For a beginner attempting to use rope/chained weapons, how cliche would it be to have them getting it wrapped around themselves?
I kid you not when I say the first and most common injury you’ll get from the three-section staff when first learning to wield it involves hitting yourself in the head.
Chain/rope weapons are about gaining force with momentum, which means you’re learning to keep the weapon in a state of constant motion. With a weapon like the shaolin dart, the nunchaku, or the whip chain, you use your body as the guide to redirect the weapon while it is moving. This is not just your hands and your wrist, but your upper arm, your shoulders, your sides, your legs, and even, in some cases, your neck. The more complicated the motion, the more difficult the weapon, the more likely you are to make mistakes during training, and chain weapons are the pinnacle for weapon difficulty.
Look at the three-section staff, if you can’t imagine it rebounding at the wrong angle and hitting you squarely in some place very painful during the learning process then… well… lol. That’s unrealistic.
You’re going to lose control of a chain weapon at some point (probably multiple points) during training. And, honestly, you’re going to end up with it wrapped around you at some points on purpose simply because that’s a great way to make it stop moving.
The question about whether or not this will be cliche in your writing is going to depend not on the character getting their weapon wrapped around them, but how this occurs and what kind of motion they were going for to begin with.
Take a moment, (or an hour if you watch this instructional video with John Su) to familiarize yourself with the movement patterns of the weapon you want to write.

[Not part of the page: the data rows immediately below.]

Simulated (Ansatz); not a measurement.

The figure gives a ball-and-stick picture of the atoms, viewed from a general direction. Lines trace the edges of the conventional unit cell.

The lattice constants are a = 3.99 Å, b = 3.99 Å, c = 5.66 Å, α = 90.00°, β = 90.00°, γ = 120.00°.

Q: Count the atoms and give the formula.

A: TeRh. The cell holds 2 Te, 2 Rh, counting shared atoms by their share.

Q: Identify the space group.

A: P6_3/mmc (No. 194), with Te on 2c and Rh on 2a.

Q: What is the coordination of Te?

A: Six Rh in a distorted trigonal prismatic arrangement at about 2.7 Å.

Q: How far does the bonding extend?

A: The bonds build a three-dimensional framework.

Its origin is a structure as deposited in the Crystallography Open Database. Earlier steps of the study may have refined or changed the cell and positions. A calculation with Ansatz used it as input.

If your character is doing a forward spin at the side of their body, then the chain is unlikely to wrap itself around their whole body as part of a mistake. The chain is actually unlikely to wrap itself around anything. In fact, the weapon is more likely to lose the forward momentum, hitch in the middle, stop spinning, and fall to the ground. The chain whip is likely to only wrap itself around the neck, for example, if the practitioner is doing a specific technique which involves the neck. Or a technique which involves their body, and in those cases more likely to wrap around a specific body part in a tight spiral than the whole body.
So if you were imagining the whip chain wrapping itself around the character’s feet and body in such a way that they fall to the ground then you’re not just edging toward the territory of cliche but also that of unrealistic. Mistakes that come from the chain moving in an unnatural manner for the sake of showing the character making said mistake are going to be cliche.
You have to be going pretty fast for the weapon to wrap around you multiple times, and part of your training is learning to control it just enough so you can perform a catch and release. This involves learning to not just moderate your speed at specific junctures during the technique, but also mastering the patterns of circular movement. It’s not just that the weapon is going to wrap around you, but that you control when and how it does.
See take this example. They won’t be going this fast in the beginning, they should practice slowly and in individual pieces or they’re far more likely to hurt themselves. However, even an experienced practitioner can end up with the whip chain hitting them or wrapped around them in a way they didn’t intend.
Still, the term beginner is also a misnomer. The whip chain or nine section chain, the rope dart, the three section staff, the nunchaku, are all advanced weapons at the end of a comprehensive martial arts curriculum. They are Eastern weapons, and there is a specific pattern of advancement all students follow before they reach a point where the weapon becomes accessible. So, you don’t join a martial arts school and get to start using a chain weapon right off. You will begin building the whip chain’s technical foundation while studying the staff, just as you begin with hand to hand techniques before gaining access to the staff weapons. If the character you envision learning to wield the whip chain does not have at least three to five years of martial arts training under their belt with a firm foundation in hand to hand and, at least, some training on the staff then that is not realistic. More likely they’ll go through the staff weapons and the bladed weapons before they get to the flexible weapons. (This is especially true if you plan to have them using the whip chain in combat rather than exhibition.)
Your character may end up a specialist in flexible weapons, but they should have a solid foundation in martial combat before they get there. Remember, this is a weapon that specifically builds on the techniques of other weapons. They progress together, and you can’t learn one without the other.
Now, there are weapon traditions like some Western traditions where you can pick and choose what your character knows. These specific chain weapons are just not one of them.
The chain weapon isn’t just going to wrap around your characters so they get tangled in it, it’s gonna full on hit them too. More often than not. Sometimes in the face.
Example: Downward arc over the head, under the left armpit, across the right shoulder, and whumph right into the nose/mouth.
If you want this weapon wrapping around your characters, you gotta get that circular patterning down so your audience can visualize the misery your characters inflict upon themselves.